Wednesday, October 20, 2010

iPad is Great...if people on the street call you 할머니

The iPad is going to arrive in Korea very shortly.  Today, this article was posted in the Korea Herald.

In the U.S., the iPad, at first, was everywhere. It is being sold at Apple stores, at an electronics store (similar to an eMart in Korea), and also at Verizon (the American version of SK Telecom).  There are many iPad applications, which are largely available on the iPhone and iPod Touch.  However, unlike the iPhone and the iPod Touch (I own the iPod Touch myself), the iPad is too limited for actual use, unless you have very young children, or are a grandmother/grandfather.

As usual, all the great photo album applications and iTunes, the App Store are all available.  The keyboard is actually quite good:  the keys are naturally spaced from each other.  There are some pretty nice iPad-only applications as well.  For ebook reading, the iPad may be the best.  Amazon's Kindle is very popular in the U.S., and non-existent in Korea, as result of the huge number of book publishers in Korea, who have very obviously tried to prevent widespread use of eBooks. 

However, let me briefly explain why the iPad has missed sales expectations in the U.S.  First, the price.  It will be twice as expensive as any netbook.  It will be as expensive, if not more expensive, than an average notebook.  It does NOT have a hard drive.  It has no USB ports.  It does have WiFi.   And that is it.  Some of the best features, such as video rental, will not be available in Korea. 

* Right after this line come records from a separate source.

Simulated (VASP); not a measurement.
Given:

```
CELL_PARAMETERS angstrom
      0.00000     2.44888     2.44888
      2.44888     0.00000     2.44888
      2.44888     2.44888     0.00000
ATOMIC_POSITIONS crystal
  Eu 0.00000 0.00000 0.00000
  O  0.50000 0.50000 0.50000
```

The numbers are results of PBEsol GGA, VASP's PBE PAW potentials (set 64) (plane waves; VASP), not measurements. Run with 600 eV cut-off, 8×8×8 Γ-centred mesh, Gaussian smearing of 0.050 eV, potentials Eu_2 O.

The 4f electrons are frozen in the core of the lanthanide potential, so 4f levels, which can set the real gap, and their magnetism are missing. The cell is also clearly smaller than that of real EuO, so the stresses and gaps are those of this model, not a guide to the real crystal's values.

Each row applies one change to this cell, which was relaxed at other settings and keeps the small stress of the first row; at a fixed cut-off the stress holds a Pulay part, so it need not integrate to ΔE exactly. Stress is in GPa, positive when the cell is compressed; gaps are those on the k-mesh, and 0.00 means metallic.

So while, the iPad is a beautiful looking machine, and of course, the applications work seamlessly, it just does not have the functionality to justify the price.  For feature-hungry Koreans, there will be great interest, the decline of that interest will also likely be rapid.  Koreans learn quickly, which means that after the first set of buyers, who are dedicated to all things Apple, will not be able to convince those who are more skeptical.  So unless you are a 할머니, it probably won't work for demanding Korean consumers.